Copeville Station circa 1880
The unincorporated community of Copeville lies between Lavon and Farmersville on State Hwy 78. Copeville was organized by Kentucky native John Miles Cope. He settled in Collin County in 1848 with his parents and brother on land in the Willis Roberts and Hezekiah Walters Survey. The area was originally known as Black Spot. In 1878, Cope became the town’s first postmaster. By 1885, the community had a church, a bank, a cotton gin, a sawmill, a flour mill, a saloon and a general store that also housed a doctor’s office. Thomas King had platted the original town site in 1877. But in 1886, the community moved one mile northeast to be next to the New Gulf, Colorado, and Santa Fe Railroad tracks. Local merchant James E. Jones, who gave the railroad land for its right-of-way and depot, operated the town’s first general store at the new site. Copeville became the shipping point for area farm products and Bois D’arc timber, which is valued for its density and toughness.

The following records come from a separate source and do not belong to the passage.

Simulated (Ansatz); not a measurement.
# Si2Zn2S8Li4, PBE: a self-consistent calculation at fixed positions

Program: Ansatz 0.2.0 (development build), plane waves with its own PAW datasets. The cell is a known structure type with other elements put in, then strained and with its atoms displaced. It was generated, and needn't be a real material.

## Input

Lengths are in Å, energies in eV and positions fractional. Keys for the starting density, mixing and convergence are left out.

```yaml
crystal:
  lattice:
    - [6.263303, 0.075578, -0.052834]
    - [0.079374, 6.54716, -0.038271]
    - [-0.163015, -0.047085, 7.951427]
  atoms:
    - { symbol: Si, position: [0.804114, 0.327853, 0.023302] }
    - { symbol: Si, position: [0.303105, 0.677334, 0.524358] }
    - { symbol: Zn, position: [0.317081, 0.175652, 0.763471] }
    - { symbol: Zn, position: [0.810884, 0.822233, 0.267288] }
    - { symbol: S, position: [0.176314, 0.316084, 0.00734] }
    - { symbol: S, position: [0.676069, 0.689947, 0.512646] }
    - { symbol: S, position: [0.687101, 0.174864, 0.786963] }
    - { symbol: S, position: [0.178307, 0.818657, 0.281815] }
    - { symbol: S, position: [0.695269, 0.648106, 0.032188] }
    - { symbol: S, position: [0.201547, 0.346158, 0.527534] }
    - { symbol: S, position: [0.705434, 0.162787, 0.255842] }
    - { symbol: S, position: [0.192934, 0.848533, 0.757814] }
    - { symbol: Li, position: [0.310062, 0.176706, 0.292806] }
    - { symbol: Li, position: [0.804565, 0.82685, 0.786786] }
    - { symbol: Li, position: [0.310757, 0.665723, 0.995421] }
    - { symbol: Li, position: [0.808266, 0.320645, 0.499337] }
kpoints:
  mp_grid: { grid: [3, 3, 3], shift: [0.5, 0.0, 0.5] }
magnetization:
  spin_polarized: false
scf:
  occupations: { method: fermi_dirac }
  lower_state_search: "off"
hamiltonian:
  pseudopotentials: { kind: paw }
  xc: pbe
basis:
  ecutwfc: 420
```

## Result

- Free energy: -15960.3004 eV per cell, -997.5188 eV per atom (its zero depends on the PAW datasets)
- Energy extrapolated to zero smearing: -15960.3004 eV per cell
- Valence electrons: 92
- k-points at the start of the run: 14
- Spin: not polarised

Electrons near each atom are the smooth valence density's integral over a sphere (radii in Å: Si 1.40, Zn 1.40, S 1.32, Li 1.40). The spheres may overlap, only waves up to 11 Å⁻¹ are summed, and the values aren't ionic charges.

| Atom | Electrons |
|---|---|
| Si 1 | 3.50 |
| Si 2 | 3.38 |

The Karo School, located at the original town site, started in 1895. Although the community never incorporated, by the early 20th Century, it had grown to about 300 residents. The Copeville School operated from 1913 into the 1940s. In 1921, Copeville became one of the country’s first towns to have a female postmaster. Her name was Elizabeth Pearce. In the early twentieth century, two local congregations, the First Methodist Church of Copeville and the First Baptist Church of Copeville (organized as the Mount Pleasant Baptist church in 1857) relocated to the town. In that era, the town’s businesses included the Craft Hotel, a drugstore, a pickle factory and several general stores. Just after World War II, Copeville had 150 residents, two churches, five businesses and a school. Copeville is growing today and has its own water supply. It is served by the Community Independent School District and the Nevada and Josephine Fire Districts.